I really love Indian food. I think I've loved it since elementary school, when I went over to friend AK's house for a birthday party and her mom served us tandoori chicken with naan bread. That was probably my first exposure to Indian food and I loved it that first time. In high school and college, friend PJ's mom would make tons of delicious Indian food and I would get to partake, by virtue of being PJ's friend and roommate.
After college, I no longer had opportunity to eat homemade Indian food and it wasn't until moving to Hong Kong that I started my love affair with it again. However, I had severe and dangerous allergic reactions while eating it and couldn't figure out why, until I made the discovery that I was highly allergic to cashew nuts. A lot of Indian dishes use ground up cashew nuts as a thickener and a rich base and the nuts continually caused me problems when eating Indian food out. Even when carefully asking the restaurant which dishes had cashews, I repeatedly had problems. Husband then made the decision for me; there was NO MORE Indian food, as each incident meant that I was rushed to the emergency room, windpipe closing up, face swelling up and a variety of rather unpleasant reactions.
Around the same time of discovering this cashew allergy, I started becoming friends with GWK. She was Indian, born and raised, living in Hong Kong, an expat much like I was. We quickly became fast friends as we realized that we had much in common, our love for hikes up the mountain, our appreciation for nature within the hustle and bustle of the city, and our enjoyment of good food. Our husbands were already friends so our friendship was the icing on the cake for them.
GWK would often ask me to eat at her house after our hikes through the hills of Hong Kong (yes there are beautiful verdant hills in Hong Kong) and I would politely refuse. I didn't want to tell her why, so I would make excuses, such as I had eaten too much before, or I was dieting, or I just wasn't hungry. Each time she would look a little bit sad, as I was refusing her food, so I finally had to tell her my allergy to cashews. She nodded solemnly when I explained and then she said, "I will cook you Indian food WITHOUT cashews."

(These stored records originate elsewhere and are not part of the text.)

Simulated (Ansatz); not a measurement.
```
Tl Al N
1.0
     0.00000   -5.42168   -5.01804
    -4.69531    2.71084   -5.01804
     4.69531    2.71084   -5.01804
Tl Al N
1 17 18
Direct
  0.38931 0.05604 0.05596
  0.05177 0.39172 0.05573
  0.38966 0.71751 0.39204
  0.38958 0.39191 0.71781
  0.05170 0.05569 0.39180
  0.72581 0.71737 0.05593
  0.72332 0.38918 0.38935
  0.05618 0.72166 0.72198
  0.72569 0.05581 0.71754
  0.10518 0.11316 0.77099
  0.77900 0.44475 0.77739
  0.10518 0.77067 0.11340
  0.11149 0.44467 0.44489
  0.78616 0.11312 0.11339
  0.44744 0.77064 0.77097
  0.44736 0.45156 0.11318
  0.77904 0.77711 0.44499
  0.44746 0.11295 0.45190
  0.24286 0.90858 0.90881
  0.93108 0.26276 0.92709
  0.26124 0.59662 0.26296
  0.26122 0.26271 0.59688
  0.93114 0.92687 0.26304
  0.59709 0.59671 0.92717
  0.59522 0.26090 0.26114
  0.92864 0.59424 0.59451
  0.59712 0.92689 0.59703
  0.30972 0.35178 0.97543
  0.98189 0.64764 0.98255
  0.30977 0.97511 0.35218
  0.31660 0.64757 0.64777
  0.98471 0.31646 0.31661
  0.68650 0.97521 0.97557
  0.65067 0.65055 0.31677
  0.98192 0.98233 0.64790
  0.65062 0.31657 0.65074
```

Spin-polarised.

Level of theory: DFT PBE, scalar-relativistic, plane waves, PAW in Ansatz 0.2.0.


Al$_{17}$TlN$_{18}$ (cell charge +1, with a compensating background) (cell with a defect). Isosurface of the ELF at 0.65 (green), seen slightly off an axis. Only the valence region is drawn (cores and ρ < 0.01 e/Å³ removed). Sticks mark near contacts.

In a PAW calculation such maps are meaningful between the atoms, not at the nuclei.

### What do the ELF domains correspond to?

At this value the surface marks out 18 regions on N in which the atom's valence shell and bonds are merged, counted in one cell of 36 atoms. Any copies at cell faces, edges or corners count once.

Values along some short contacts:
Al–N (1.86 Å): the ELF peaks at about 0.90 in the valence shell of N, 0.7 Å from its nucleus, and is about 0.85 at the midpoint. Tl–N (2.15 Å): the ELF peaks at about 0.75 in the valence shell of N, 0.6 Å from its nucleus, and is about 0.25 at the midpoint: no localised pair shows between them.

She fed me and our friendship blossomed. I'd like to say that it was our strong relationship that allowed us to become fast close friends, but I have to admit that the way to my heart is through my stomach. The food, the excellent food, definitely did not hurt the friendship. GWK's incredible generous heart did not hurt the friendship. Her ability to make me food often and her desire to feed me often did not hurt the friendship. Lest you think I just took from this relationship, I also cooked for her in return plenty. (She was, in particular, partial to my brownies.)
This dish is my favorite of the dishes that she cooked. Often her husband VK and she would invite Husband and me over, and we'd eat plates of this dish, one after the other. VK would often tease me that the amount of food I put away would feed an elephant, and warn me not to sit on the more "fragile" pieces of furniture in his house, but I didn't care. The biriyani, with all of its spices, richness and fantastic colors was simply too good to pass up. At VK and VWK's biriyani parties, I would be the first one at the dish, scooping out the amazingly fragrant rice and the last person still eating.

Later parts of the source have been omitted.